I totally mowed the lawn yesterday.

And mother said I'm "not good with yardwork."

And the yard really looks quite excellent. Of course, my neighbor Clarence came over and weed-eated it which greatly improved it's overall appearance. And of course, I had to call and ask for directions about how to start the damn lawnmower, but truth be told, I did mow the yard all by myself. And the only casuality was my left foot. It has four huge ant bites, but that's to be expected in Texas and in an untreated yard. Plus now I know to wear tennis shoes.

Please add on to my lawn mowing expertise, weeding my garden today. I watered my tomatoe plants and pulled grass out from around my cacti and cursed weeds from amongst my flowers.
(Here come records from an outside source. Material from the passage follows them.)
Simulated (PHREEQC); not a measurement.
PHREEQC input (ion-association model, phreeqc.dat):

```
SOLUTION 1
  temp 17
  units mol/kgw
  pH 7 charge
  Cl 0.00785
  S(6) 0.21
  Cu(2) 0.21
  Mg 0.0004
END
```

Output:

Then I borrowed Clarence's rake and took care of some leaf problems along the side of the house.

Clarence and I had a good chat. Bandit his dog was out working with him too. I need a dog. Not now though, I've got enough to handle.

It's amazing. I think I mowed the yard once growing up. I hated it. Amy loved it. Mom always martyred herself to do it. And sometimes dad mowed too when mom had some other laborious chore to execute. So I never really had to. Someone else always took care of it. Even at Northridge Drive where we were expected to mow the yard, I didn't cause I'm allergic to grass and it just didn't seem like fun. I'd rather buy an extra month's supply of toilet paper or trash bags than take my turn to mow the yard.

But now that I'm a proud home-owner, things are different. I like to mow the yard. I don't plan on paying anyone to do it for me. I like to make my garden look nice. Who knew? Who knew that this nose-in-a-book-i'd-rather-play-make-believe-than-play-sports-or-mow-the-yard girl would ever be where she is today?

I understand something now about a sense of ownership, of taking pride in what you've accomplished, of how desparate one must feel when the government or war or banks threaten to take that away from you.

Home ownership. I love it.

All but the antbites.

1 comment:

Anonymous said...

Not just tennies, but the heaviest shoe you have - to protect from any bites, or that steel blade that is whirling around, or a hidden rock that turns into a missle. But I am proud of you.